Tosser's Independent Trading


Today's post kind of follows on from yesterday's. We watched The Big Short yesterday afternoon; a 2015 film based on the book of the same name by Michael Lewis about the corruption and fraud that lay at the very heart of the 2008 financial crash. I won't wreck the film - or the book - for those who've not seen either: but suffice it to say that the nub of the tale is rooted in the underlying systemic lie of free-market Capitalism: that markets are free and self-regulating, and governed, if at all, by the prudence and propriety of its actors. Not so, as I've said repeatedly before, ad nauseam.

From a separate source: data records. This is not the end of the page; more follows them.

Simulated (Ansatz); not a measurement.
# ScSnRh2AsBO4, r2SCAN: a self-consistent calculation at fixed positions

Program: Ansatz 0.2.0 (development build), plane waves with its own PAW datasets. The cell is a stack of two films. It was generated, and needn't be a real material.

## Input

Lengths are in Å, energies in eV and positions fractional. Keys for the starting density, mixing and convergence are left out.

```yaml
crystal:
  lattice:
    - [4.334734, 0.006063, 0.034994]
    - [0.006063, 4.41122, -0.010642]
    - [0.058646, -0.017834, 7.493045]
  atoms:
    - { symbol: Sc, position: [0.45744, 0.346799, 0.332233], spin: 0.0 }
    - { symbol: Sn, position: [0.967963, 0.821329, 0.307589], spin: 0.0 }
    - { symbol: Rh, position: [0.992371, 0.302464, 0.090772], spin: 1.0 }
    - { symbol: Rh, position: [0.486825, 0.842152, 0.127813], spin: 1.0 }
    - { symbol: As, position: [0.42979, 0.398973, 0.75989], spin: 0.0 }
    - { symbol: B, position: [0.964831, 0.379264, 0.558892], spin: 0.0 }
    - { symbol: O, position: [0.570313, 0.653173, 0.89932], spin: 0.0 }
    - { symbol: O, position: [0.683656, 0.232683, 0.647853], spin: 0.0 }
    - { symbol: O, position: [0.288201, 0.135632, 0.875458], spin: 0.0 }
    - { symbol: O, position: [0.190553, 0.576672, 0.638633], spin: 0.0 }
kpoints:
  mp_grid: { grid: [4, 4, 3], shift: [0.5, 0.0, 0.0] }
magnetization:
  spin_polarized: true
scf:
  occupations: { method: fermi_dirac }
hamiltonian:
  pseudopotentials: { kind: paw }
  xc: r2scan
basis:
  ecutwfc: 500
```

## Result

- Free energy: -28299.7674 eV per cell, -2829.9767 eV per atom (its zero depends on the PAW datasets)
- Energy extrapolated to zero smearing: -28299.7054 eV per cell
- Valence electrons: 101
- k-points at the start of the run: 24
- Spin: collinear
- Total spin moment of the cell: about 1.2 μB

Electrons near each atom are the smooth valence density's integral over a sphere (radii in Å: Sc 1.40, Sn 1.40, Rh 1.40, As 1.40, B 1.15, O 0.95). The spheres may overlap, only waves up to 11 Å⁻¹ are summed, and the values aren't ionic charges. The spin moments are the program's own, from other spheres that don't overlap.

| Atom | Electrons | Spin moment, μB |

Fair trading has always been generally seen as being one jump ahead of your competitor, either by dint of price and/or quality of your commodity, or by seeing advantageous changes in the market before they [your competition] do and acting accordingly to get the jump on them.  Communications has always been key to to trading on the financial markets [blog posts passim] with its apogee (read nadir) being High Frequency Trading. Pulling the wool over the eyes of the opposition is what it all amounts to in the end. In normal walks of life, fraud is treated as fraud, and punished as such; but 'economies of scale' and the 'respectability' of those in charge of what after all is our money and the economy - of which we're an active and integral part - hold sway over morality and the rule of law.